I'm beginning to think these efforts are doomed from the start. Now don't get me wrong, I think a lot of good can come out of the effort to build community. After all, God doesn't require our perfect plans or blueprints to do amazing things. God's going to do amazing, incredible things no matter what. So I'm not trying to be fatalistic here.
But if the problem is in the very structure of church, we're not going to fix our issues with relationships by adding new things or fixing old programs built on that structure. If the problem is the structure, then we're going to have to look at tearing everything down and starting over.
Drastic? Perhaps. But what do we have to lose? After all, it's not like Jesus said as he ascended to heaven: "Go and make disciples of all nations by making the church look exactly like it will two thousand years from now". There's nothing about the structure of our churches as they stand today that can't be reimagined. By-laws, VBS, buildings, budgets, fog machines, satellite campuses, zoom bible studies, steering committees…tell me if I'm wrong, but can't the church be the church without any of these things? If there's something about how things are currently structured that is poisoning the relationships inside the church, why not tear it all down and see what we can come up with?
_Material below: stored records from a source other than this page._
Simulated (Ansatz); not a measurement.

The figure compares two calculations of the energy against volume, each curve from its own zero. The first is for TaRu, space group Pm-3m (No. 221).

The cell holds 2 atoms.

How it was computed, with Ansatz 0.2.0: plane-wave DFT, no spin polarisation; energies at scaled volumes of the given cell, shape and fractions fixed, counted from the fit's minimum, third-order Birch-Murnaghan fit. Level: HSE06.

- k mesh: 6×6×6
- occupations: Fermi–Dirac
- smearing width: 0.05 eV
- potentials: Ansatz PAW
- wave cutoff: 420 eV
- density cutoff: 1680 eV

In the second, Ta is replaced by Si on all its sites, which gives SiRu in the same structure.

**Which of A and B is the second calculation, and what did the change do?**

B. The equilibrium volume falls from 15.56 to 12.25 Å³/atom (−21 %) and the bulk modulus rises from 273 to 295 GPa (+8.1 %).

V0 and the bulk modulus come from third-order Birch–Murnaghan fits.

I guess it boils down to this: what's more important to us? Is it figuring out what's poisoning our relationships? Or is it preserving what we have? I don't mean to make a straw man argument here. The church in its current form has and is doing some amazing things. But does that mean we have to keep building off of what we have? Or are we willing to tear it all down to see if maybe, just maybe, we've been building off of the wrong blueprint, or at least an obsolete one?